Tue, December 19, 8:30 to 10:00am, Marriott Marquis Washington, DC, Georgetown University Room

Abstract

It’s Paris, 1947. The city is exultant but in chaos, with the economy in shambles, a fiercely growing anti-colonial movement, and increasing resistance to the throng of GIs swarming its cobbled streets. Cecile Rosenbaum, from a bourgeois Jewish family, cannot reconcile the random forces that have permitted her to survive the Holocaust. Repulsed by French society, which she views as collaborationist, she begins an affair with fellow student Sebastien Danxomè. For his part, Sebastien is driven to outdo the colonialist society that has subjugated his home. He finds himself caught between the allure of Cecile and of Paris, and his duty to return to Africa, where his father, the King of Dahomey, expects him to take up the fight for independence. To Mack Gray, an African-American GI involved in the black market, success is measured by easy money and the trophy he’s vowed to bring home: a white wife, with whose blond hair he boasts that he will “mop up my momma’s floors.” But Cecile, whom he meets in a jazz club, turns out to be an Alice-through-the-looking-glass reflection of Mack himself. She is white but a minority, from affluence but oppressed, a witness to legalized terror and outraged as a result. When she becomes pregnant, the three must come to terms with the complexity of a world that is at once familiar and completely new.

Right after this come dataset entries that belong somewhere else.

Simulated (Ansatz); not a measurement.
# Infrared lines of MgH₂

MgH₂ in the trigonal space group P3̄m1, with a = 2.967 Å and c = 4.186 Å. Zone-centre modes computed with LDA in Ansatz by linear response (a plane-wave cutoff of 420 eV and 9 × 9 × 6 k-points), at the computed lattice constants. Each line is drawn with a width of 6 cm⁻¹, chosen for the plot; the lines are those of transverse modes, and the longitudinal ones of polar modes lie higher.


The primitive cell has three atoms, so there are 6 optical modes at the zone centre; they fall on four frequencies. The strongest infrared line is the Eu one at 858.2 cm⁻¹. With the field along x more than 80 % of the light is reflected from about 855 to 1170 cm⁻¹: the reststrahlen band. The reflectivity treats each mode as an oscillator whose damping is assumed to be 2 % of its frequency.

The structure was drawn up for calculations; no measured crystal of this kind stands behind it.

My novel, What Is Hidden Cannot Be Loved, emerged from the letters between my grandmother and my mother, from 1955 to 1984. Focusing on an unlikely love triangle — between a Holocaust survivor, a colonial subject of France, and a black GI — WIHCBL moves from the seventeenth-century Slave Coast to occupied Paris to Civil Rights-era Kansas and explores the blurring, deliberate as well as unexpected, of cultural, racial and religious lines.